A bipartisan group of 147 senators and House members have signed onto a letter to leadership in both chambers calling for quick action to approve the Creating Helpful Incentives for the Production of Semiconductors (CHIPS) for America Act, which would provide $52 billion in funding to help revitalize U.S.-based semiconductor manufacturing.
The CHIPS Act is contained in separate bills – the America COMPETES Act in the House and the U.S. Innovation and Competition Act (USICA) measure in the Senate. Each chamber has approved their bill, but the two need to be joined through a House-Senate conference committee. There has been little visible evidence of that conference process since the House passed the COMPETES in early February. President Biden called on both chambers to get to work on the reconciliation process in his March 1 State of the Union address.
Leading the effort on the March 8 letter to House and Senate leaders are Reps. Doris Matsui, D-Calif., and Michael McCaul, R-Texas; and Sens. Mark Warner, D-Va., John Cornyn, R-Texas, and Mark Kelly, D-Ariz.
“[…] we write today to urge you to preserve the full $52 billion included in USICA during the conference process to implement the CHIPS Act. Securing this funding as soon as possible will help address severe shortages in the semiconductor supply chain and reestablish American leadership in global semiconductor manufacturing,” wrote the lawmakers.
They said the CHIPS Act would “restore semiconductor manufacturing back to American soil by increasing Federal incentives to stimulate advanced chip manufacturing, enabling cutting-edge research and development – securing the supply chain, and bringing greater transparency to the microelectronics ecosystem.”

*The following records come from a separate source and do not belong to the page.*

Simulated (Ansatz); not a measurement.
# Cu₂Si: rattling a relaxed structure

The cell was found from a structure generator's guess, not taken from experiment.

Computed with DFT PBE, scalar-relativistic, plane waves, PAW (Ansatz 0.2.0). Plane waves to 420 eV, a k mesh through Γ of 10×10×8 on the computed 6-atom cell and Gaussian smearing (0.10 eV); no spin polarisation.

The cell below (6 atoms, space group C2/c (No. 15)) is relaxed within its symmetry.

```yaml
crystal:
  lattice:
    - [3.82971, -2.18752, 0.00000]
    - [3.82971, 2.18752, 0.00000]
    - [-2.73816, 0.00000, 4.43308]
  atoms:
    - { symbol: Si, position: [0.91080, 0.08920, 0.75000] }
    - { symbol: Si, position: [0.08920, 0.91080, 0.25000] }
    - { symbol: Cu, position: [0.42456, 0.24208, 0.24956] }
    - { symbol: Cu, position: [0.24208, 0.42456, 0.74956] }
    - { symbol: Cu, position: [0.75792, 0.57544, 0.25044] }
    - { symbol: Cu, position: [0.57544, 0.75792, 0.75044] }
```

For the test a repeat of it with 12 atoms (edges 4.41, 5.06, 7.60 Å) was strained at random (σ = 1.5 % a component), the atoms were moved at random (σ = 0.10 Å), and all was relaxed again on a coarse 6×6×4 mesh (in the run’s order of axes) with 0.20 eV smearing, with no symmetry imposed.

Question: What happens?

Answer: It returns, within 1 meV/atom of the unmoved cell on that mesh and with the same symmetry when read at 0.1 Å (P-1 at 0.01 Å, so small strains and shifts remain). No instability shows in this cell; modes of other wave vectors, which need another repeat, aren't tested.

The CHIPS Act was approved as part of the Fiscal Year 2021 National Defense Authorization Act, but funding the measure is a separate matter that needs further congressional approval.
“The funding and structural reforms included in CHIPS will create a more resilient domestic semiconductor supply chain which will help prevent future shortages that cause GDP drag, job losses, more expensive consumer goods, and national security vulnerabilities,” the lawmakers wrote.